Momma's been beating herself up quite a bit these last few days. For a lot of different, but related reasons.
First, there has been The Baby Shower Question. We're just about to start our third trimester, and The Bean will be here before we know it. According to traditional "Emily Post" etiquette, one simply doesn't have a baby shower after your first child. But, with all due respect to Ms. Post, she has failed to address situations like ours. There is no etiquette guide, no "right way" to welcome this new baby into the world. This tiny, active little Bean who kicks Momma with such regularity and force I can't help but rub my tummy and talk to him as if he's already here. This Bean who is providing our family with a sense of hope, of a future that holds happiness. This Bean who deserves celebration. This Bean, who will have his own baby shower, despite the critics, the skeptics and those who choose to judge.
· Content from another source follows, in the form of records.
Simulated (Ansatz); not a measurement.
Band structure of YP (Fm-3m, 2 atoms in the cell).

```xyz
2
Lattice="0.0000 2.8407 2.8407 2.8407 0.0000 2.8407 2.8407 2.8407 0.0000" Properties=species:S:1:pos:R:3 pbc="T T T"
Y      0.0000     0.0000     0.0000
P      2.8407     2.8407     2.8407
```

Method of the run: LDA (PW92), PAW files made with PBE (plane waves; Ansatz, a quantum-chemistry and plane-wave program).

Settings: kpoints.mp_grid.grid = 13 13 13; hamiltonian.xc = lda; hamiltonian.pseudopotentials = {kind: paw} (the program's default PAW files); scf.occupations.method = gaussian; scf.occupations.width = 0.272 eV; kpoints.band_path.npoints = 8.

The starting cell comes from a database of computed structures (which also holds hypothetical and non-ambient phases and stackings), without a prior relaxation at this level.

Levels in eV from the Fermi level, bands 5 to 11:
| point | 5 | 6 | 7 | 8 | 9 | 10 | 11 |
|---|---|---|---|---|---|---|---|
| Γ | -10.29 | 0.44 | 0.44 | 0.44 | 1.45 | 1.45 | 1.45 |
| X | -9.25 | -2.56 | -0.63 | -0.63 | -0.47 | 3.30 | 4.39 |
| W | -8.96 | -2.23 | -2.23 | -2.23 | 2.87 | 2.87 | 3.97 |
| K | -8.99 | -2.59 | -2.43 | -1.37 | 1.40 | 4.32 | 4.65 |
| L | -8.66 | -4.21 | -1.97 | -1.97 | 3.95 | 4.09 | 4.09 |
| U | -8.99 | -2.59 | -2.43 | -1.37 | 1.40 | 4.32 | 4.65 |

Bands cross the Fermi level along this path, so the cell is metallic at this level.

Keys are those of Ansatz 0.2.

Which brings me to the second issue. With the decision to have a baby shower, comes the need to create a registry. Which means the requisite trip to Babies 'R' Us. Momma hasn't stepped foot in that store since before you died. My last trip in there was to buy a few Christmas gifts for you. My last visit to their website, captured in my "items recently viewed" area, includes all the toys I was considering as gifts for you. I assumed this trip would be unbearable. That the thought of creating a new baby registry would bring me to my knees. Peanut, we gave so much of your "baby stuff" away to charity since Dadda and I didn't plan on more children. And now...we need to replace it. But, surprisingly enough, the trip turned out to be an almost joyful event. Dadda came with me, and we revisited many old, happy memories. We picked out items for The Bean based on what you did or didn't like. We chose items similar to, but not duplicates of, what you loved most. We remembered the joy and anxiety of anticipating your arrival. And, for the first time, I allowed myself to truly embrace the love and excitement I already feel towards The Bean. And, I felt guilty...almost as if I were betraying you.
And this brings me to my final issue. Peanut, I've forgotten something. Try as I might, I simply cannot remember the last morning I took you to daycare. I can't remember what you were wearing. If it was an "easy" drop off day, or one where you cried as I walked out the door. I can't remember hugging you or kissing you good-bye. Did I sit in the parking lot and watch you through the classroom window, like I did some mornings? I so desperately want to remember. But...it just isn't there. How can that be???
Peanut, I've had to comes to terms with the fact that I cannot and will not be able to remember every single detail of every day we had with you. But, I've also learned to be surprised and overjoyed by the memories that pop up when I least expect them. There is no rule book for grieving over you, or celebrating your little brother. There is simply the guiding principle of doing what feels right in the spirit of love. Love for you, love for The Bean, love for our families and friends, love for all who support us through prayers and kind words. And that, my Peanut, is the core - the foundation - of your Peanut Effect.
I love you. I miss you. I miss you. I miss you. To the moon and back.